PDF Parser and FlateDecoder

Corey Fournier

3.54/5 (8 votes)

Jul 23, 2009

MPL

1 min read

83873

3513

Demonstrates how to parse objects in a PDF and inflate FlateDecode sections.

Download source code - 1.53 MB

Introduction

Here is full code from start to finish on how to extract streams from a PDF file and inflate FlateDecode sections. SharpZipLib source is also included so everything will run right out of the box.

Using the code

In the attached code is a small project with one file that shows how to operate everything. Below is the code in the OpenDocument event so you can see how simple it is.

Dim ofd As New OpenFileDialog()
Dim ow() As PDFParser.ObjectWrapper
Dim sb As New System.Text.StringBuilder()

ofd.Filter = "PDF|*.pdf"
ofd.InitialDirectory = _
  System.Environment.GetEnvironmentVariable("%USERPROFILE%") + "\Desktop"

If ofd.ShowDialog() = Windows.Forms.DialogResult.OK Then
    ow = PDFParser.Objects.GetAllObjectBlobs( _
            New System.IO.MemoryStream( _
            System.IO.File.ReadAllBytes(ofd.FileName)))
For Each wrapper As PDFParser.ObjectWrapper In ow
    sb.Append("********************" + wrapper.header + _
              "**************************" + vbCrLf)
    If wrapper.header.Contains("FlateDecode") AndAlso Not _
           wrapper.header.Contains("DecodeParms") Then
       Try
        sb.Append(PDFParser.Inflator.FlateDecodeToASCII(New _
                  System.IO.MemoryStream(wrapper.bytes)))
       Catch ex As Exception
        sb.Append("EXCEPTION: " + ex.Message)
       End Try
    End If
    sb.Append(vbCrLf)
    sb.Append("*********************************" & _ 
              "***************************************" + vbCrLf)
Next
txtInflatedContents.Text = sb.ToString()

Detailed code use

Use the static method "GetAllObjectBlobs" and pass in the bytes of the PDF file.

PDFParser.Objects.GetAllObjectBlobs()

The method will return an array of ObjectWrappers. This will give you all of the bytes in the stream as well as the header.
You can then determine what you want to do with the stream. I implemented a simple decode method. I say simple because this does not reflect Adobe's specifications, since the encoded methods could be nested or flate-decoded several times.
Once you determine if the stream needs to be decoded, make a call to "FlateDecodeToASCII".

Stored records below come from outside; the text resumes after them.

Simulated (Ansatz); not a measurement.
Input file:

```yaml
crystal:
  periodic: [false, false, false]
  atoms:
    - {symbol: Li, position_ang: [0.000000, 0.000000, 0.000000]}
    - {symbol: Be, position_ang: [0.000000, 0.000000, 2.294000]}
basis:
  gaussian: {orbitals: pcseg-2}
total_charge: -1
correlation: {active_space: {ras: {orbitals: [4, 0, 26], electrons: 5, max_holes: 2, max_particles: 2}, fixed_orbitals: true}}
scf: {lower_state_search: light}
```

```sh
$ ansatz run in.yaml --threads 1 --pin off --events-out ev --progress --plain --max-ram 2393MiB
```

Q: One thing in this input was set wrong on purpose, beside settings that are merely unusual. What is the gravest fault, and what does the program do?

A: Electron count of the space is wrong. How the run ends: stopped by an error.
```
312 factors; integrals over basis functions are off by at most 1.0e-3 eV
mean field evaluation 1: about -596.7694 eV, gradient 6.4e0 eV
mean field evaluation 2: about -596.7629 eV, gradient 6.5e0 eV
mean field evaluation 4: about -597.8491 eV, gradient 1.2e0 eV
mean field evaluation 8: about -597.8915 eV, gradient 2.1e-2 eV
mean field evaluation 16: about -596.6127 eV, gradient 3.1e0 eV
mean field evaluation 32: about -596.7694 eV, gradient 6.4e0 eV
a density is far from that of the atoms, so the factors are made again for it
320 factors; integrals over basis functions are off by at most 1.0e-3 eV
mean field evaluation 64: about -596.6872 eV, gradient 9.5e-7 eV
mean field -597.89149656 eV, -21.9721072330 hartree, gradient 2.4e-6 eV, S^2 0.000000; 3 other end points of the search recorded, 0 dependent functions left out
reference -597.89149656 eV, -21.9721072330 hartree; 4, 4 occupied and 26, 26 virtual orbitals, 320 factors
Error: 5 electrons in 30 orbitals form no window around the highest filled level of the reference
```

PDFParser.Inflator.FlateDecodeToASCII(New System.IO.MemoryStream(wrapper.bytes))

That's it. Very simple functions to give you the ability to break out object streams and inflate them using FlateDecode.

Points of interest

The code does not look for encryption.
Only inflates to a stream or ASCII.
I have noticed while testing a file that is not compressed, it has sections marked as FlateDecode, but it gives an invalid header exception. I don't know why that is.
This has only been tested on PDFs created by Adobe LiveCycle Designer ES 8.2.
Code examples are in VB.NET and all libraries are in C#.

History

06-17-09 - First release.